But why? After all, I have expressed my love for books here on a number of occasions, and stated my distaste for a hugely popular but soulless phenomenon that has blasted many of my favourite bookstores into oblivion. 

But I have also acknowledged that the time would come when I would not be able to resist the inexorable march of the e-reader, in fact when I would only be “cutting off my nose to spite my face” by rejecting its blandishments. Trying to stem the tide of history didn’t work for Canute and it is not going to work for me either. 

But this does not mean the beginning of the end of my reading the traditional paper-based books. I’ve only just published one myself – hardback, dust cover, high quality paper – the works.

No – far from it.

I’m not going to suddenly ditch my entire book collection at a stroke. Indeed, neither my buying nor selling strategy should change, other than that I will purchase an e-book where the print version does not exist. Several books have come on the market recently that I would like, but are only available in electronic form. I have no alternative, therefore, but to acquire the means of reading them.

There is an added motivation in that, in this same spirit of “if you can’t beat them……”, I am contemplating self-publishing my next book as an e-book. So I need to join in the game sooner rather than later.

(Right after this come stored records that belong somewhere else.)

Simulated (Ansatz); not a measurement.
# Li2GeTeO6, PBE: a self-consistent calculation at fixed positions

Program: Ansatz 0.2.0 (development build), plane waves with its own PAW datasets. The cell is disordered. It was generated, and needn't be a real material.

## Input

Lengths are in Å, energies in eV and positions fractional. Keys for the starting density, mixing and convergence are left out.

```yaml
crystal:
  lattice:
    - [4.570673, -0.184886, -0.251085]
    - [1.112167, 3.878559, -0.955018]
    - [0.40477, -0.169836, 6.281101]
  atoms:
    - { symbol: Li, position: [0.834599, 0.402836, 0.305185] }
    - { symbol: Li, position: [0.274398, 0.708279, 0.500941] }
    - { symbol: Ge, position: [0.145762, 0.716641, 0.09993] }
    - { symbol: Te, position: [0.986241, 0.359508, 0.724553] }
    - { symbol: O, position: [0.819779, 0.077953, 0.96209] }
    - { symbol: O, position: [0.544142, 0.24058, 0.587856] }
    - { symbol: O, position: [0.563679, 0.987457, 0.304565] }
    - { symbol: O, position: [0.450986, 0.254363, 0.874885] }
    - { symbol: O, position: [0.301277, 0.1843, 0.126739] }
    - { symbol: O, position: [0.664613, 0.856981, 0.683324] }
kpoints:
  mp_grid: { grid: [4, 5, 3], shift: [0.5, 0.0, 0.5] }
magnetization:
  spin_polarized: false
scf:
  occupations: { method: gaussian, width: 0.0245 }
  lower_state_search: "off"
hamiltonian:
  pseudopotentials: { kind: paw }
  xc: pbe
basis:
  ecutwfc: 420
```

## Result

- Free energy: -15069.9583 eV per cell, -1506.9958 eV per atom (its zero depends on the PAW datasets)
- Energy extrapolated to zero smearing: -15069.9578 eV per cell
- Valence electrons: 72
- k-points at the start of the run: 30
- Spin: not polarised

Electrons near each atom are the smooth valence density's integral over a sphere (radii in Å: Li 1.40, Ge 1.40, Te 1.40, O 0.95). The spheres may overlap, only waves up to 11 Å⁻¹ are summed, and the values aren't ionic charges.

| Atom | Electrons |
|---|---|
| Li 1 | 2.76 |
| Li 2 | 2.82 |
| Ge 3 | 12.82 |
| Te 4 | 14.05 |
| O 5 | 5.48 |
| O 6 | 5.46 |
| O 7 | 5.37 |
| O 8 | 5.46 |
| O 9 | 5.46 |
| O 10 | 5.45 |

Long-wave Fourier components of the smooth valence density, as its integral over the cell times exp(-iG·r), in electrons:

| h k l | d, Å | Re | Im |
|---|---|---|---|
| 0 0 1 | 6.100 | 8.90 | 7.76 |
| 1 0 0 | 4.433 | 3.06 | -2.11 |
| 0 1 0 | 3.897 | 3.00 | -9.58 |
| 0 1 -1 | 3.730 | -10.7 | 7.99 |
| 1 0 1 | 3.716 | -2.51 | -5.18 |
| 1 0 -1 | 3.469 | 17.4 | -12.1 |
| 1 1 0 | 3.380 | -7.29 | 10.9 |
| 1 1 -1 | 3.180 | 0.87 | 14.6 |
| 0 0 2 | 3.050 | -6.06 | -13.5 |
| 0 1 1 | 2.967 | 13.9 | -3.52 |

Now, rather than spending weeks beforehand deciding which book(s) to take on holiday, I will be able to download the two or three in contention, affording me the added advantages of not only of reducing the weight of my cabin luggage on the outward flight, but creating space for the addition of “proper” books for the return.

So – Shakespeare, Dickens, Hardy, Maupin, Bryson and company – rest easy, you will continue to have a cherished place on the bookshelves, or wherever I can find room for you in the house. You are no more likely to be destined for charity shops and boot fairs tomorrow than you were yesterday. 

And I fully expect that the arrival of my e-reader will encourage me to read much more than, shamefully, I have been able, or rather chosen, to do heretofore.

No more agonising for hours beforehand over which books to take with me to the local coffee shop or on a train journey.

And no more risk of developing back problems carrying too many bulky books around with me just in case I changed my mind as to which of them I wanted to read in transit.

If further evidence were needed of the reluctance with which I’ve taken this momentous step, I have, or rather my wife has, only purchased the basic model – bells and whistles are conspicuous by their absence.

But I might as well buy a fancy leather cover while I’m at it.

Oh……and my first download?

101 Free Things To Do In San Francisco by Daniel Davidson.

Now there’s a surprise.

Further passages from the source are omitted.